Carnival is the most popular holiday in Brazil, and Rio de Janeiro is the most well-known and richer festival, attracting thousands of tourists from all over the world. The climax of the holiday is the Parade at Marquês de Sapucaí, or “Sambodromo”, where different Samba schools fight for the title of Carnival Champion. Samba, live colors, splendid costumes and beautiful women are the main ingredients of this great dispute. The queries appraised during the parade are: drums, music, harmony, evolution, theme, assemblage, allegories and accessories, costumes, front commission, “mestre-sala” and “porta-bandeira” (the couples spinning with the school’s flag around the avenue).

The dates for Carnival vary from year to year depending on Easter Day. Usually the holiday occurs between the end of February and beginning of March. The first day is always a Saturday and the last day is always the next Wednesday at noon.

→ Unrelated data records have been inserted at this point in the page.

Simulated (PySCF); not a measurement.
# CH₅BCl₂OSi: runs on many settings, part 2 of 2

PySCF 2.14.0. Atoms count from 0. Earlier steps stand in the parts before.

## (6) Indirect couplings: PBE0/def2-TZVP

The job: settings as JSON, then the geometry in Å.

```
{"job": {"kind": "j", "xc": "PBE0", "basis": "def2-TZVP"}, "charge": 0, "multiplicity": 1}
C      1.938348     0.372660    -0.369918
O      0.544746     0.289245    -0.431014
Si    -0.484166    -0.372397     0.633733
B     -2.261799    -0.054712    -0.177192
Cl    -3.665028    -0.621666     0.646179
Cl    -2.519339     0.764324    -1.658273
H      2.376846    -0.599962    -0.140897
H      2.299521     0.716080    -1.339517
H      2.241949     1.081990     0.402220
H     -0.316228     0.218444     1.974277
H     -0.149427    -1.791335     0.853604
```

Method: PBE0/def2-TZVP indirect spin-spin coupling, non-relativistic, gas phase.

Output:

Carnival has lots of possible origins, which lead us to thousands of years before Christ. The word “carnival” may have its origin in the latin expression “carrum novalis”, used by Romans to open their festivals. Or maybe in the word “carnelevale”, which means “farewell to meat”, in Milanese dialect, a reference to the beginning of Christian Lent.

Different from the carnival that happened in the rest of Europe (and that disappeared nowadays), the carnival that was done in Portugal was a joke; where people would get dirty by throwing everything possible, specially food, at one another. It was that carnival that was brought to Portugal’s colony, Brazil.

In the middle of the 19th century, bowls, bands and clubs emerged to do more than reunions and parties. At the beginning of the 20th century, emerged the parades that were shaping up and getting bigger, originating the Samba schools that exist to this day and make the carnival in Rio.

Carnival in other Brazilian states:

In Salvador, carnival starts in december, with the Conceição da Praia Festival. The greatest attraction is the “trio elétrico”: musicians go through the streets on top of enormous trucks with potent loud-speakers, playing the carnival hits for the people to dance. The “trio elétrico” emerged in 1950.

Another expressive and popular carnival parade takes place in Recife and Olinda, where the people dance listening to “frevo”, a typical carnival rhythm. There’s also the “maracatu”, originated by the African slaves that where inhabitants of Recife centuries ago.

São Paulo
Initially the carnival in São Paulo happened in saloons, and was a fancy party. But then it got influenced by the carnival in Rio and repeated the same style of samba schools in Rio, creating a parade that equals in popularity and luxury to the one in Rio.